WASHINGTON -- After a year and a half of seeking faster
economic growth, the Clinton administration has now reluctantly changed course, putting the stability of financial markets ahead of rapid economic expansion.
No longer do administration officials promote low interest rates and a falling dollar. The economy's health, coupled with the political uncertainties that have led an already weak dollar to sag further, has driven the administration to abandon those early policies.
The forces driving the shift became clearer in the last week, as the dollar's slump forced 16 countries to come to its rescue on Wednesday. And on Friday, U.S. employment figures provided new evidence that the slow, jobless recovery that began in 1993 was now neither slow nor jobless.
As a result, officials now appear resigned to higher rates and a strong dollar -- two policies that will brake the economy and dampen job creation this year.
The shift has been expressed most clearly by Treasury Secretary Lloyd M. Bentsen. Three weeks ago, he expressed without criticism his expectation of further increases in short-term interest rates of up to half a percentage point by the Federal Reserve. And on Wednesday, he organized the international rescue of the dollar.
"This administration sees no advantage in an undervalued currency," he said then.
The goal of the shift in policy is not to stop the recovery. The aim is to do whatever possible to ensure that the economic expansion is as long and inflation-free as possible -- ideally lasting through the next presidential election in 1996.
"Growth is good for this society as long as it doesn't pass the point of tripping off inflation," Alan S. Blinder, one of the administration's most influential economists, testified before a congressional committee on Friday.
But Mr. Blinder, an economist from Princeton University and a member of the White House's Council of Economic Advisers who has been nominated by President Clinton to become the Fed's next vice chairman, gave an unusually cautious definition, at least for a Democrat, of how much growth could trip off inflation.
If growth persists for longer than two years at an annual pace of 3 percent -- a fairly modest rate -- then inflation could resume, he warned.
The Clinton administration's shift could prove unpopular with liberal Democrats who have criticized the Fed for its rate increases. But it is in keeping with Mr. Clinton's political goal of positioning himself as a Democrat who is not feared on Wall Street.
More basically, it reflects a basic change in the administration's view of where the real risks lie in the economy.
In the 1992 presidential campaign, Mr. Clinton made reviving a moribund economy his central promise and talked of stimulating the economy with federal spending programs, usually described investments. "We have to both bring down the deficit and get our economy going through these kinds of investments in order to get the kind of wealth and jobs and incomes we need in America," he said in a presidential debate on Oct. 16, 1992.

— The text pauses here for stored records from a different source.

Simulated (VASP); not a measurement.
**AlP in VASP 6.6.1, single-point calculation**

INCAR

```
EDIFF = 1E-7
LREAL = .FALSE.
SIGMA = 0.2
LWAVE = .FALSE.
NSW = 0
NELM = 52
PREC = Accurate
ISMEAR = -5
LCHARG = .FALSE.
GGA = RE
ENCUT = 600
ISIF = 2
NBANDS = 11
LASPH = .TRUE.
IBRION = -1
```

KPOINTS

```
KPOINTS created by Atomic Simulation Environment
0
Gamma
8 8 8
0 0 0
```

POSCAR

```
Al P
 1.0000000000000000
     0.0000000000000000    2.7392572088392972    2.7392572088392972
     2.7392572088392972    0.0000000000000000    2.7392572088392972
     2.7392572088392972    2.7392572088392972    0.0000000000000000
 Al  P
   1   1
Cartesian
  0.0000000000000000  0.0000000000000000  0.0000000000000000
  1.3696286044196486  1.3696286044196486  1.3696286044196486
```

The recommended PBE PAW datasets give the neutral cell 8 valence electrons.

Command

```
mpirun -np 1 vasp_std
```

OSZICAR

That talk faded in office, particularly after congressional Republicans defeated the president's economic stimulus proposal a year ago. Administration officials then began pointing to low interest rates as the engine of recovery.
But, as Mr. Blinder said on Friday, back then, pursuing faster growth by holding down rates posed little risk of inflation, while slow growth posed a strong danger of keeping millions of Americans out of work.
Now, he said, the economy is so close to producing at maximum output that inflation has become more of a worry. Growth that is too fast is now as dangerous as growth that is too slow. "The
risks are not one-sided" any more, Mr. Blinder said.
Robert E. Rubin, the head of the president's National Economic Council, said in a telephone interview yesterday that the American economic policy had been consistent since Mr. Clinton won the election.
The difference now, Mr. Rubin said, is that the American economy is much further along in the business cycle.
"When we took office, what we wanted to do was get a sustained recovery going, and that is what we have accomplished and put ourselves on a path that on average, over time, will produce solid growth and moderate inflation," he said.
As a result, administration officials now pay more attention to inflation, although they also continue to watch for signs of slowing growth, Mr. Rubin said.
"With growth now at a healthy rate, people are more focused on the issue of inflation than they were when growth was low," he said. "And as you would expect with higher growth, people expect slightly higher inflation, but they still expect inflation to be at moderate levels."